Facebook Rolls Out GIF Maker

From video to pictures to deep thoughts, Facebook needs people to keep posting original media. It’s consumer content, not reposted news stories, that engrosses other users — and keeps engagement levels high.

To that end, the social giant is rolling out a GIF maker, which turns users’ videos into the looping -- and oftentimes loopy -- media files.

A growing number of users can find the feature alongside options to add Snapchat-like face “masks,” frames and interactive filters. It is built directly into the camera of its flagship app.

First noticed&n bsp;by The Next Web, the new GIF maker only allows users to share their creations as a Story, or on their Facebook page.



Facebook debuted its new camera in late March, which added the option of augmenting photos and video with silly filters and editing effects. Like Snapchat -- which has recently inspired most of Facebook’s new features -- the new camera also includes “reactive effects.” It allows users to augment environmental changes around them.  

Facebook is also working with advertisers to supply photo filters designed to market a particular product -- or simply build brand awareness -- and entertain users at the same time.

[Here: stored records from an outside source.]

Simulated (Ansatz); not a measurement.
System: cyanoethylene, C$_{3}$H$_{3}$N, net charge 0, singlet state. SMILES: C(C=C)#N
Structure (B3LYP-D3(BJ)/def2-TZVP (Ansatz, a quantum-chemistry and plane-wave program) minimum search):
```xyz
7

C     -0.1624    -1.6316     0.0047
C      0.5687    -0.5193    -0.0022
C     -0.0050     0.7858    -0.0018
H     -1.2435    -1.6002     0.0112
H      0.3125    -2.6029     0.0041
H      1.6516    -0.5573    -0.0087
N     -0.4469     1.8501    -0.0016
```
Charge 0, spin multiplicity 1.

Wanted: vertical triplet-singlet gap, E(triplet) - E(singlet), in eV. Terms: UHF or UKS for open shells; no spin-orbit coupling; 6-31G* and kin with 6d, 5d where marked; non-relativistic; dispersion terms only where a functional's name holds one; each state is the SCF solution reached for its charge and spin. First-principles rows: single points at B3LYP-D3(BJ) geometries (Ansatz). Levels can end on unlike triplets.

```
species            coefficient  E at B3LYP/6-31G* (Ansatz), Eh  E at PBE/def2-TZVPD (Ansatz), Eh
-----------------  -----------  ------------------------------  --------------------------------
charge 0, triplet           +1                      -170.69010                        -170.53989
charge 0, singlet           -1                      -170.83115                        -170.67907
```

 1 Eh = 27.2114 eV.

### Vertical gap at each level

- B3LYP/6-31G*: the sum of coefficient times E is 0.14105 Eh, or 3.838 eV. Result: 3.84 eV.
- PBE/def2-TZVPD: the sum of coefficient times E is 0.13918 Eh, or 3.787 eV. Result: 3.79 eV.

Among other campaigns, Facebook is employing the camera feature to promote a number of feature films, including "Alien: Covenant," "Despicable Me 3," "Guardians of the Galaxy Vol. 2," "Power Rangers," "Smurfs: The Lost Village" and "Wonder Woman."

The addition of GIFs is a no-brainer, considering Facebook increasingly owes its success to video.

“Facebook’s users are captivated by videos on the platform,” eMarketer forecasting analyst Monica Peart noted in a recent report. “Video, both live and recorded, is a key driver of growing user engagement and advertiser enthusiasm.”

The social network’s domestic display business is poised to jump 32.1% to $16.3 billion -- or 39.1% of the U.S. display market -- this year.